Although I was raised in a Jewish home, we did not attend synagogue regularly. We mainly went during the High Holidays. I learned the meaning of Rosh Hashanah and Yom Kippur from going to services. It meant apologizing to God for wrongs committed and asking for forgiveness. Traditionally on Yom Kippur, also known as the Day of Atonement, we also ask for forgiveness from others. Part of this involves stating “To those, I may have wronged, I ask forgiveness.”
I recall explaining the holiday to my non-Jewish friends. I probably oversimplified it but would equate that day to my friends who went to confession at church. They asked for forgiveness as often as needed; we saved it up for Rosh Hashanah and Yom Kippur.
The Key to Immunity
It took me a long time to see the impact of holding on to anger or resentment. Its effects were not just emotional but physical. When I look back on the most difficult challenges I have been confronted with, I see a direct correlation between those challenges and my physical health.
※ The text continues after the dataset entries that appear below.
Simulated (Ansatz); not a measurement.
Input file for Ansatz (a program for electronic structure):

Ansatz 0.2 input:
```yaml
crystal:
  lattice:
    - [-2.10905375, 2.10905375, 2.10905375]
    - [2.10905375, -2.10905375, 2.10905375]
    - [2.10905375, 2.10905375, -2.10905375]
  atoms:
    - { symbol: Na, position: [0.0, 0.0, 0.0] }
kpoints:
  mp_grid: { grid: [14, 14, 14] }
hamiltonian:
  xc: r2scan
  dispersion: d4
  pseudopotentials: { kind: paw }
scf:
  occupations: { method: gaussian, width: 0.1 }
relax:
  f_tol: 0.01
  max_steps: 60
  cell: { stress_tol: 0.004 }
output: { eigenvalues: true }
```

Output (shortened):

Once I began noticing this pattern, I realized I needed to make changes for no other reason than it was damaging my immunity.
How Do You Practice Forgiveness
Learning to forgive is not easy. What is angering or upsetting can be something inconsequential or maleficent.
My initial journey was to block out the noise. If someone was doing or saying something that made me angry or was hurtful, I would tune them out and mentally tell myself not to listen or react.
While it certainly helped at that moment, the anger still festered. Looking back, I know at the worse time in my life, the anger I was holding onto led to an overall imbalance. I was lethargic, not sleeping, tense, anxious and my breathing was irregular. I knew I needed to forgive but that too was painful. How do you forgive someone or something that has inflicted pain?
Tools That Helped On My Journey
Under normal conditions, I thought myself balanced. To lose this sense of balance was destroying me. I knew I needed to let go and move on. In fact, the word I chose for the upcoming year was Release. By wearing this word, it would serve as a daily reminder to release any negative feelings and find forgiveness.
Other practices I incorporated include:
- Spiritual guidance
- Listening to music
- Reading Affirmations
I wish I could point to one practice that was the impetus between my understanding that to regain my balance and find peace. It was more a culmination of all of these practices.
What Forgiveness Means to Me
Once I started practicing forgiveness, I realized I was able to achieve my former balance. Holding on to anger, resentment, bitterness is destructive and honestly, depleting. Forgiveness gave me power and energy, By power, I simply mean that I was able to consciously choose not to allow situations or people to cause me to react with anger. When I incorporate forgiveness into my life, I feel at peace.
One Final Thought
There are many affirmations on what forgiveness means. One of many affirmations that resonates with me states:
“Forgive anyone (I added in anything) that has caused you pain or harm. Keep in mind that forgiving is not for others. It is for you. Forgiving is not forgetting. It is remembering without anger. It frees up your power, heals your body, mind, and spirit. Forgiveness opens up a pathway to a new place of peace where you can persist despite what has happened to you.” – Les Brown
Many of my friends also practice forgiveness. We’ve discussed how liberating it truly is, freeing our souls and allowing us to redirect our energy.